J.D. DURKIN: All right, folks. Good morning members, one and all. Chris Versace and I are back, as we are every Monday morning, to take a look at the week ahead. But let's first kick off with a review of last week's latest moves.
Chris, good morning. Thank you for being here, my friend.
CHRIS VERSACE: Oh, Happy Monday to you, J.D..
J.D. DURKIN: All right, buddy. So you used recent wins and names like Ford and CBOE to upgrade both McDonald's and Qualcomm as well from the bullpen. Give us a quick breakdown of your thinking there, of the timing, and really what's motivating your move starting with Mickey D's?

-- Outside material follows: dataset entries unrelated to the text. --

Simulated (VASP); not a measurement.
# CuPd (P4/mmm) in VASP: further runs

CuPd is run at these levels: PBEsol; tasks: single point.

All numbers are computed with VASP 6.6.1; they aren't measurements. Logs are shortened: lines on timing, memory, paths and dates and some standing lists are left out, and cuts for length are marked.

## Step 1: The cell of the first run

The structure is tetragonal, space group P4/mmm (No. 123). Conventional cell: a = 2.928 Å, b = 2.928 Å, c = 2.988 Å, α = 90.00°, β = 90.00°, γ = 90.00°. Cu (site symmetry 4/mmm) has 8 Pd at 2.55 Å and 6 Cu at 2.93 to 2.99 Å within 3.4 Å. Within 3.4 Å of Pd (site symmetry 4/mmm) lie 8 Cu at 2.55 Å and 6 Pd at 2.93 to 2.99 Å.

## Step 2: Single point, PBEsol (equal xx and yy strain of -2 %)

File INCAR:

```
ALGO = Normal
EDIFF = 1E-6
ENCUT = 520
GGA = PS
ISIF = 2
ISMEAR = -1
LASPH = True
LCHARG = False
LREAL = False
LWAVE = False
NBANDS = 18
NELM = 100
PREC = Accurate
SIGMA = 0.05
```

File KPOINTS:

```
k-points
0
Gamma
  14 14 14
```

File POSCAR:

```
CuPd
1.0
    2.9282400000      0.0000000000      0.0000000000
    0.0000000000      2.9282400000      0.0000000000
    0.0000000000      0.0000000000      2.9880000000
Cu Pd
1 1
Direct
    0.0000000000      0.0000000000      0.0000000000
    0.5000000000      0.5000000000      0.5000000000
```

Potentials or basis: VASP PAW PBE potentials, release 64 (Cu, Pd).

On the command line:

CHRIS VERSACE: Well, look, as you pointed out, over the last few weeks, we've added both companies to the bullpen. We really want to grow the exposure to these names given what we're seeing unfold. What I mean by that is, look, we're looking ahead at the economy in the back half of the year. We know that gas prices are moving higher. We also know we have the return of student debt payments soon. And we also know that credit card debt for consumers is over $1 trillion at let's just call it "elevated interest rates". So our thinking is that consumers are going to have to trade down as they continue to eat out.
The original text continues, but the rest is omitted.